Today, seven years on, we remember the Grenfell Tower fire, in which at least 72 people lost their lives. 

Once again we express our solidarity with the bereaved, survivors and wider community of the Grenfell Tower in their ongoing search for justice. 

Their fight is a fight that concerns every single one of us. 

Today and everyday we fight for the people of Grenfell. We fight for the victims, the survivors, and the wider community.

We fight against the deregulation that allows the insulation manufacturer Celotex, the distributor SIG Technical Services, the US cladding firm Arconic, and the fire engineers Exova, to cut corners, flout regulations and knowingly sell deadly materials all for the sake of profit. 

We fight against a political culture and system that rewards profit at the expense of people’s lives and a politics that reduces the lives of working class residents across the UK to a cost-benefit analysis. Emails revealed that councillors and officials from the Royal Borough of Kensington and Chelsea saw Grenfell Tower as just one of the ‘poorer performing assets in the housing stock’, not worth spending money on. In a sea of mansions and luxury flats, in one of the richest boroughs in Europe, the residents of Grenfell were sacrificed to save £300,000.

We fight against the people who ignored, harassed or gagged the tenants who raised concerns. Ignoring concerns is an experience shared by tenants across the UK. In Lochend, Living Rent members who have asked for simple repairs for years were forgotten and ignored by the council until they joined Living Rent and fought and won a commitment from the council to fund £18m a year in retrofits.

We fight against a racist housing system in which BAME households remain more likely to experience poor housing quality, fuel poverty, homelessness and overcrowding.

We fight against a hostile environment that saw many flats overcrowded with immigrant families. In Glasgow, people seeking asylum have been forcefully removed from their homes into cramped, degrading and unsafe hotels by the private contractor Mears. And then when granted asylum, refugees are being given days before they are evicted with no ability to access housing and no thought as to where they will live. 

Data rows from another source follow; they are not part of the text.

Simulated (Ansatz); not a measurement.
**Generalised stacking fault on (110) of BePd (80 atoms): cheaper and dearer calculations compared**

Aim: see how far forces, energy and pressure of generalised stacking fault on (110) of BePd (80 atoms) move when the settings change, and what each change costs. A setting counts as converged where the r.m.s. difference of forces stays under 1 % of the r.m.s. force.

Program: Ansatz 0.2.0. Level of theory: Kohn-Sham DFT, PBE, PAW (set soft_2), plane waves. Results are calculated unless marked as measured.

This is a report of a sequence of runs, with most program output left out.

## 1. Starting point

And we fight for tenants. We fight for tens of thousands still living in buildings covered in flammable cladding, and we fight for the millions of tenants – overwhelmingly working-class, black and minority ethnic tenants – trapped in unsafe, unaffordable, insecure and badly-maintained housing. In September 2022 in Bristol, an asylum seeker from Afghanistan, Abdul Jabar Oryakhel lost his life in a high rise fire. In response members of ACORN knocked over 1000 doors which were predominantlyBAME households to form a campaign to win over £100m from the council in the form of fire safety wardens, sprinklers and improved cladding. 

We fight to ensure that we meet the Grenfell community’s call to never forget and to build real housing justice, and ensure: ‘never again.’

Alone politicians, contractors, companies and landlords can ignore us but united together we are able to fight back and get what we deserve.

Today we remember Grenfell and organise to ensure never again.